Longitude Prize Lets Public Choose Next Scientific Innovation

May 20, 2014 11:01 AM EDT | Jordan Ecarma

A British foundation is bringing back the historic Longitude Prize to award £10 million in a voting contest to choose the next scientific innovation.

After public votes from May 22 to June 25, the Longitude Prize 2014 fund will go to one of six important areas of scientific research, The Telegraph reported. The BBC will hold the voting contest on its website and by text. 

The prize, which has been developed by the innovation foundation Nesta, will fund a project with a focus selected by the members of the public. Voters have a challenging field to pick from since every option represents an important field of scientific research to affect everyday people around the world.

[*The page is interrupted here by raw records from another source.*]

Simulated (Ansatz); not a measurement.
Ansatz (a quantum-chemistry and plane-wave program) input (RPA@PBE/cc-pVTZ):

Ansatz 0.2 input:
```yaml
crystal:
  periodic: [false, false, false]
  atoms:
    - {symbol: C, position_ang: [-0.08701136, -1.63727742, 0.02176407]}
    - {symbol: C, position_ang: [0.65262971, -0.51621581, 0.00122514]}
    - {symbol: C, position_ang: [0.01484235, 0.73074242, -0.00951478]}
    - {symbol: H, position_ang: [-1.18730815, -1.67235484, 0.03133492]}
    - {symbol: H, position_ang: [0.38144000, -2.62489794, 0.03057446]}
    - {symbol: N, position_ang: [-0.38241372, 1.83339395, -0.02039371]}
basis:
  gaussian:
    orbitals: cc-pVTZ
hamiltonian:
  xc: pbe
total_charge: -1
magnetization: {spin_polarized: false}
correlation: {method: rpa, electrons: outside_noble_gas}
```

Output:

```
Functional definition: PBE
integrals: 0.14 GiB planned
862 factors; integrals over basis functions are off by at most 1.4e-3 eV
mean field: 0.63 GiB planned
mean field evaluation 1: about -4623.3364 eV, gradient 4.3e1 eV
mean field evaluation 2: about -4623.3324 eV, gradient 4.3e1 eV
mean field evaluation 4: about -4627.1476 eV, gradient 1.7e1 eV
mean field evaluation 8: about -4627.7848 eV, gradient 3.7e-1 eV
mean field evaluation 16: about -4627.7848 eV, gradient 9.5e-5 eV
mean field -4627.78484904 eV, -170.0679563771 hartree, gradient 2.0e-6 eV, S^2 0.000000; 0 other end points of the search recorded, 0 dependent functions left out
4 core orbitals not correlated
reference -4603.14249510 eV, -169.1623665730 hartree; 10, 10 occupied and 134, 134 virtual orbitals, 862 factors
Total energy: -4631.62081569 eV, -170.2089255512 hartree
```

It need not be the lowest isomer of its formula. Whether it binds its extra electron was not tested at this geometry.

They can choose between food innovations to ensure that the world's growing population stays nourished; technologies that help people with dementia stay independent; universal access to clean drinking water; airplanes with low emissions that won't damage the environment; solutions to give mobility to paralytics; or developments that will keep antimicrobial resistance at bay.

The research topics were selected by committee in a process that started last summer, according to the Longitude Prize website. More than 100 scientists and researchers from a range of backgrounds developed the specific challenges from broad themes. The selections were also influenced by the public through the input of focus groups.

After the challenge topic has been selected, people can submit specific ideas to accomplish that goal. Starting in September, the Longitude Prize will run for about five years, with the winning idea expected to be chosen by 2020.

Now in its 300th anniversary year, the Longitude Act goes back to a working-class clockmaker named John Harrison, who worked in 1714 to solve the navigational problem of measuring lines of longitude from pole to pole.

As nations including Spain, the Netherlands and France offered rewards for the solution, the Lincolnshire clockmaker discovered the answer, which lay in using a highly accurate marine chronometer.